Boys are like hurricanes
Of course, if you have a boy--or (gulp) multiple boys--you know this. But as a non-mom, I am repeatedly surprised by this fact, by the whirling energy they spin off, by the way my brain spins when they leave the house.
My church runs a Kids Club on Wednesday nights for mostly neighborhood kids, mostly kids of immigrant families. I'm one of the leaders. Because I live in the neighborhood also, kids have often want to come over to my house to hang out.

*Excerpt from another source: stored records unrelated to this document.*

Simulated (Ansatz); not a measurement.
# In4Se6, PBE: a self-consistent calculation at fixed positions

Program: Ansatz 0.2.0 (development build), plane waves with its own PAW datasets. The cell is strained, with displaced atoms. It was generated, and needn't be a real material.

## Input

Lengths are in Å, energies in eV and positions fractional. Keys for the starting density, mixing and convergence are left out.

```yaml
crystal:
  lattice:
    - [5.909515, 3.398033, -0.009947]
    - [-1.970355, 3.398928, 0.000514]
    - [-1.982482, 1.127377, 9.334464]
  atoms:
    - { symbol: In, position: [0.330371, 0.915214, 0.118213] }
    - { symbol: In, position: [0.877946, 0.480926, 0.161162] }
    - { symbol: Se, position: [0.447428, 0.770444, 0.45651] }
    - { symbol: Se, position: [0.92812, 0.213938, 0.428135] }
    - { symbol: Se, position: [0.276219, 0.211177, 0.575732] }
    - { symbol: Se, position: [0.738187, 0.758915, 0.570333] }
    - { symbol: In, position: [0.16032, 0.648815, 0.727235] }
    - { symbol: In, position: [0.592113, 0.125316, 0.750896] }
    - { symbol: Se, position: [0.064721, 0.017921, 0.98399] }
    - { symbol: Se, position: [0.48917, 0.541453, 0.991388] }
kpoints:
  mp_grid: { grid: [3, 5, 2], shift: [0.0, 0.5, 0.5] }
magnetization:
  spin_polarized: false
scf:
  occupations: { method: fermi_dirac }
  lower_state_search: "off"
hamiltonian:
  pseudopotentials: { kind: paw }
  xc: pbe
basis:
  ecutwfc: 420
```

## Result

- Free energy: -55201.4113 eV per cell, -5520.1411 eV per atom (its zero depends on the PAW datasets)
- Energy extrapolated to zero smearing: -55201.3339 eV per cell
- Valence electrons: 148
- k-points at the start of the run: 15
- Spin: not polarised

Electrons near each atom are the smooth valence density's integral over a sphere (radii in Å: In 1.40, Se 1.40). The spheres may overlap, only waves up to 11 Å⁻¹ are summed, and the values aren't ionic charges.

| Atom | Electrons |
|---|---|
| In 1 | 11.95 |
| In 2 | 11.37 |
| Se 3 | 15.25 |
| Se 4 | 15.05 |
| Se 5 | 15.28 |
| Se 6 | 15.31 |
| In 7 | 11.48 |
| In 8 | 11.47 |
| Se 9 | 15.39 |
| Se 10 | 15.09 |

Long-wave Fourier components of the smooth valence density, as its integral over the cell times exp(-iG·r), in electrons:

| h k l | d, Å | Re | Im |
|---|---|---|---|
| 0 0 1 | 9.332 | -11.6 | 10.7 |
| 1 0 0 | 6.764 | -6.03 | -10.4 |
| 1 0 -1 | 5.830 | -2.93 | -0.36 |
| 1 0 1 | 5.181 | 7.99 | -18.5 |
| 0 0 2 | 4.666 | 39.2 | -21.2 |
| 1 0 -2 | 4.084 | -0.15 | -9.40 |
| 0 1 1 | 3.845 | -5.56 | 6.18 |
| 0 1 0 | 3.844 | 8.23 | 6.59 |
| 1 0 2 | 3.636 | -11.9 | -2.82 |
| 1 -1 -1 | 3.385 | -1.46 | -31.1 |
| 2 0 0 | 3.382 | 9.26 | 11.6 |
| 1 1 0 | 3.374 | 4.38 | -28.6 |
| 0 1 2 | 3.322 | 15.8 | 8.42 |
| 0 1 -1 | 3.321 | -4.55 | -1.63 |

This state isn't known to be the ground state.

I don't have a Wii or anything; I think the kids are just incredibly bored. Practically every day as I walk my dog around the block, I hear at least 2 or 3 times, "Can we go to your house?" As a never-married person who loves kids but never had any, I appreciate having these kids around, and enjoy having them over.
And then of course there is the hermit crab in me who doesn't want anyone ringing the doorbell (and ringing and ringing), doesn't want to be bothered, doesn't want to make pudding or rent a movie or color. In Blue Like Jazz, Don Miller talked about how some people are like an electric razor that you can get about 2 hours use out of, before needing to recharge for another 22 hours. The description seems about right. But I'm working on it.
Because I have one group of sisters over quite often, the boys often get jealous. As I drop the Avila sisters off at their apartment building, my car is sometimes surrounded by furious little boys telling me that I never have them over even though Maria and her sisters always get to come over. And it's true that I find boys harder to handle.
Four boys came over Sunday afternoon and we put in a movie, and then made pudding, and then "What is this for? Where did you get it? Can I have it?" and "Look, it's a stamp! Get the paper!" and "What else is in the fridge?" and "Can I go upstairs and ride your exercise bike?" and "Where's Chloe? Why is she hiding under the table? I want to pet her!" and...practically all at once.
I know this is what parents manage every day, all day, God bless 'em, but I'm not very skilled at it. So, when they took off I did take a deep breath and revel in the silence for awhile. But if I had the choice between "peace and quiet" and not having these children in my life, of course I would choose the pudding/questions/crayons/chaos. In two hour spurts, of course.